Inside Ctrip Flight Ticket Data Warehouse: Evolution, Architecture, and Real‑Time Challenges

1. Data Warehouse Technology Evolution

Ctrip's flight ticket data warehouse started in 2008 with SQLServer, Informatica, and Kettle for modest data volumes, using SAP BO for reporting. As business complexity grew and Kafka was introduced for log storage, the original stack became unscalable, prompting a shift to Hadoop, Hive, and the Zeus scheduler in 2014.

In 2016, ElasticSearch was added for real‑time log indexing, and Presto was deployed to improve ad‑hoc query performance over Hive. By 2018, ClickHouse and CrateDB were introduced for visualization platforms, reducing four‑dimensional aggregation P90 to 4 seconds. Real‑time processing migrated through Esper, Storm, Spark Streaming, and finally settled on Flink, as illustrated in Figure 1.

2. Current Technology Stack

Production data is categorized into three groups:

Business data stored in MySQL/SQLServer.

Reference data also in MySQL/SQLServer, often cached via Redis.

Log data (append‑only) streamed through Kafka.

Data synchronization targets differ by latency:

Real‑time: ElasticSearch, CrateDB, HBase.

Near‑real‑time (≈T+1 hour) or daily (T+1 day): Hive.

Synchronization mechanisms include:

DB → Hive using Taobao's open‑source DataX (extended by the DP team) with CDC via Canal for MySQL binlogs.

Kafka → Hive originally via Camus; due to performance and monitoring issues, a custom Spark‑SQL‑Kafka tool called hamal was built to decode, decompress, and transform payloads into JSON strings, infer schemas, and generate Hive tables and sync scripts.

Figure 2 shows the overall tech stack.

3. Real‑Time vs. Offline

The current warehouse is primarily offline because flight ticket sales are not fast‑moving consumer goods; real‑time processing demands higher resource stability and incurs significant ROI challenges. However, growing business needs are driving pilot projects for real‑time warehouses in 2020.

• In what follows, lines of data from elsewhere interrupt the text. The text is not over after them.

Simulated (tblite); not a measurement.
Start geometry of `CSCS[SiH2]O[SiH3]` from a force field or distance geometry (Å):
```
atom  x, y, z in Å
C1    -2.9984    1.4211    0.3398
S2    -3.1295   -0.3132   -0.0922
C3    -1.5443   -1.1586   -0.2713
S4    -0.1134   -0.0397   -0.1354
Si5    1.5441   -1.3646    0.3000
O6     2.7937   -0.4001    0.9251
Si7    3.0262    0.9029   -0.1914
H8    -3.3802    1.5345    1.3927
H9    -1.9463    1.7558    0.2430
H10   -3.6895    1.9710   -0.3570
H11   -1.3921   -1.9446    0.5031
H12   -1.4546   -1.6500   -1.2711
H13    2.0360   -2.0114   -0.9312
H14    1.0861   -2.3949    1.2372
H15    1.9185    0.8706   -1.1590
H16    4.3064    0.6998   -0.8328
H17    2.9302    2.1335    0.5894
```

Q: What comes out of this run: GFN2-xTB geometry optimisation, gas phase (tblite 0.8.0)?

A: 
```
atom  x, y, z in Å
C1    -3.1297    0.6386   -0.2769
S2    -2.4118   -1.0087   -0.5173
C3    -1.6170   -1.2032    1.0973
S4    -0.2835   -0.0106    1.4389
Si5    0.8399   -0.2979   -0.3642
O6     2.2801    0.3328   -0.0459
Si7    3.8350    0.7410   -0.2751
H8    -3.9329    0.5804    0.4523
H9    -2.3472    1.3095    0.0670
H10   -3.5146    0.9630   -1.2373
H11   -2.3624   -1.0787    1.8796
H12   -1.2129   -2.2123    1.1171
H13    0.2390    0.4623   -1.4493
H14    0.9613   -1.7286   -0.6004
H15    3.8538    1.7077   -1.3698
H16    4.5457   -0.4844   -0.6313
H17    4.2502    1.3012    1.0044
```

4. Common Challenges in Data Warehouse Construction

4.1 Data Synchronization

To achieve comprehensive topic coverage, all production tables and Kafka topics are synced to Hive. Automation is required to generate table creation scripts, sync scripts, and handle schema changes automatically.

Two primary sync scenarios are covered:

DB → Hive : Uses schema metadata and statistics to decide partitioning (historical slice tables for mutable business data, incremental partitions for immutable log data, and full‑load daily for low‑change reference data). Changes are detected via schema service comparisons or DB publish logs.

Kafka → Hive : The legacy Camus tool suffers from MapReduce resource contention, scattered consumption records, and poor lineage visibility. hamal addresses these by consuming Kafka partitions, converting payloads to JSON, inferring Hive schemas, and writing lineage information to a ConsumerRecord table.

Figures 3‑5 illustrate the JSON conversion, Hamal design, and sync flow.

4.2 Data Warehouse Layering

The warehouse follows a four‑layer model: ODS (production mirror), EDW (intermediate), CDM (common data), and ADM (application). Data is cleansed, enriched, and aggregated into wide tables for downstream ad‑hoc queries and reporting.

Figure 6 depicts the layer design.

4.3 Data Parsing Framework

A parsing framework was built to expose high‑level APIs for business developers, allowing them to transform ODS tables with embedded report fields into normalized structures without deep knowledge of underlying big‑data components.

Figure 7 shows the framework architecture.

4.4 Operations Tools

A continuously evolving toolbox supports common repetitive tasks such as entity search, batch report recipient updates, dimension table imports, on‑call logging, script templating, and serialization utilities, significantly boosting data engineer productivity.

5. Data Quality System

A comprehensive quality monitoring system leverages metadata to detect anomalies across millions of entities (tables, topics, indexes). It extracts features from execution logs (Spark, MapReduce) to identify abnormal patterns, correlates them with historical data, and triggers alerts with lineage‑based impact assessment.

Figures 8‑10 illustrate log features, sample logs, and the real‑time monitoring workflow.

6. Application Case: Flight Price Monitoring

Ctrip monitors flight price anomalies by ingesting query and order logs from Kafka, generating feature sets for price‑related anomalies, and automatically disabling suspicious listings when thresholds are exceeded. This system has already identified dozens of erroneous pricing events.

Figure 11 visualizes the price‑monitoring pipeline.

7. Conclusion

A complete data warehouse solution encompasses data synchronization, storage, standards, metadata management, quality assurance, and operational tooling. Teams must tailor each component to their specific context, with Ctrip's flight ticket warehouse continuing to evolve toward more comprehensive, standardized, and real‑time capabilities.